It is well settled that ownership of stock does not represent ownership of any of the underlying corporate assets (First Nat. Bank & Trust Co. v Novick Realty Corp., 68 AD2d 191) and that even complete ownership of stock does not operate to transfer title to corporate property. (Torrey Delivery v Chautauqua Truck Sales & Serv., 47 AD2d 279.) However, to consider the stipulation in question as merely a contract for the transfer of corporate stock as it might appear on its face would be to focus on one aspect of the agreement and to ignore the real intent of the parties. It would ignore the very context in which the agreement was entered into. It was contemplated that Fontana D’Oro Foods, Inc. would continue as a going business enterprise, changing merely from a company jointly owned and operated by John and Salvatore to one owned and operated by John alone. Transfer of the securities was a coincidental formality.
Analysis of the stipulation as a whole clearly demonstrates the accuracy of the foregoing conclusion. The promissory note to be given by John covering $300,000 of the purchase price was to be secured by a pledge of stock, a filed security interest on the inventory, fixtures and equipment of the corporation, a second mortgage on the corporation’s premises and by John’s personal guarantee. John also obligated himself to indemnify Salvatore for all corporate obligations of which Salvatore was a guarantor as of July 31,1982, to the extent that Salvatore was not relieved of those guarantees by the lenders themselves. As part of the over-all consideration the parties transferred between themselves jointly owned real property and even corporate property. It is clear that both parties were treating the underlying corporate assets and liabilities and, indeed, the *1095operation of the corporation itself, as their own personal property and obligations and that the terminology of the stipulation classifying the transaction as one for the sale of stock was an unfortunate misnomer not representing the true intent of the parties. While transfer of the corporate securities was most certainly contemplated it was but a minor ministerial act when viewed in the over-all context of the transaction.

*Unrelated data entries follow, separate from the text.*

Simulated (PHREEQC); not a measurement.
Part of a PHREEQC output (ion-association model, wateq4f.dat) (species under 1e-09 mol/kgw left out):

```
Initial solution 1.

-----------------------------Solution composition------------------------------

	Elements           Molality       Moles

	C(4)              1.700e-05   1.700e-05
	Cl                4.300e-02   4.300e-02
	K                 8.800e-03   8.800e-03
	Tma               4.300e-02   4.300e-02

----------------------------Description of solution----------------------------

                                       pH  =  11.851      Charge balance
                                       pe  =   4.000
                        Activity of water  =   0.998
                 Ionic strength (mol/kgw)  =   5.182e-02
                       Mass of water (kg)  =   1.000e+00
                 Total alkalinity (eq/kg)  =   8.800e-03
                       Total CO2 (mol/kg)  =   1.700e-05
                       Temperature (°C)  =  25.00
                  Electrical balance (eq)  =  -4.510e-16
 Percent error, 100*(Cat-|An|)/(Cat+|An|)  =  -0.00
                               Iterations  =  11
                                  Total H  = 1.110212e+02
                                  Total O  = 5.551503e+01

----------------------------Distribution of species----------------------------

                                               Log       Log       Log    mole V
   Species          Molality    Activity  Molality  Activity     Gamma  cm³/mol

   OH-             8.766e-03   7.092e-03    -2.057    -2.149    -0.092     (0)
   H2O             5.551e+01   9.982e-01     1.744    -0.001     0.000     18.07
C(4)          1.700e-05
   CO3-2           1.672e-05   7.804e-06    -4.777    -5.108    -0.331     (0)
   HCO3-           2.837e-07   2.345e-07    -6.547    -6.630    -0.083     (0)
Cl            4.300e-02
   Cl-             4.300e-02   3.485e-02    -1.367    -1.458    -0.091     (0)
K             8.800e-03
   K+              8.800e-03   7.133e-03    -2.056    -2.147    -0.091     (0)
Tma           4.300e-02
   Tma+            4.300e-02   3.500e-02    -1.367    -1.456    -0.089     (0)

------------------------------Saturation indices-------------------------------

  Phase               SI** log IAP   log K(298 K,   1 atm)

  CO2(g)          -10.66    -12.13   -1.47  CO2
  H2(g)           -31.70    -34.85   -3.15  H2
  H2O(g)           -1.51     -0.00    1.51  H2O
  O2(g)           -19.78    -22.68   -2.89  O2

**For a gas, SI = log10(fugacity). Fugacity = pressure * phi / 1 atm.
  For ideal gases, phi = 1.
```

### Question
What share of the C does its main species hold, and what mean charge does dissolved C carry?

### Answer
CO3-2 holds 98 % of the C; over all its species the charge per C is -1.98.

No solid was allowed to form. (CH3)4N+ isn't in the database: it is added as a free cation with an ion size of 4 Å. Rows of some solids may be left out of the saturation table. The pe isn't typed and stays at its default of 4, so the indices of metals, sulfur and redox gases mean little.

Recently, the courts have been encouraged to recognize a “sale of control” exception in this type of transaction. (Thomas, A New Look at 10B-5: The Sale of Business Doctrine, 33 Syracuse L Rev 999.)
Although up to this point New York courts have not gone that far, there is recent support in some Federal jurisdictions for the process of looking beyond the coincidental transfer of securities when what is actually being transferred is control of a corporate entity. (Frederiksen v Poloway, 637 F2d 1147, cert den 451 US 1017; King v Winkler, 673 F2d 342; Chandler v Kew, Inc., 691 F2d 443.) These courts, in defining the scope and applicability of Federal securities laws, have looked to the “economic realities” of the transaction to determine whether a purchase and sale was of securities, or of a business enterprise. In examining these so-called economic realities, a pivotal factor is whether the purchaser intends by his purchase merely to make a disinterested financial investment (such as buying 100 shares of General Motors stock), or whether he will depend, for a return on his money, upon his own efforts as an entrepreneur. (Securities & Exch. Comm. v Turner Enterprises, 474 F2d 476, 482, n 7, cert den 414 US 821; Williamson v Tucker, 645 F2d 404; Frederiksen v Poloway, 637 F2d, at p 1153.)
Applying this analysis to the case at bar lends additional support to the court’s conclusion that what was contemplated was the sale of a business. Both John and Salvatore have been actively involved in the day-to-day management of the company, and it seems likely that once the terms of the agreement were effectuated, John’s expectation of profits would have depended largely, or entirely, on his own efforts and his own knowledge of the business.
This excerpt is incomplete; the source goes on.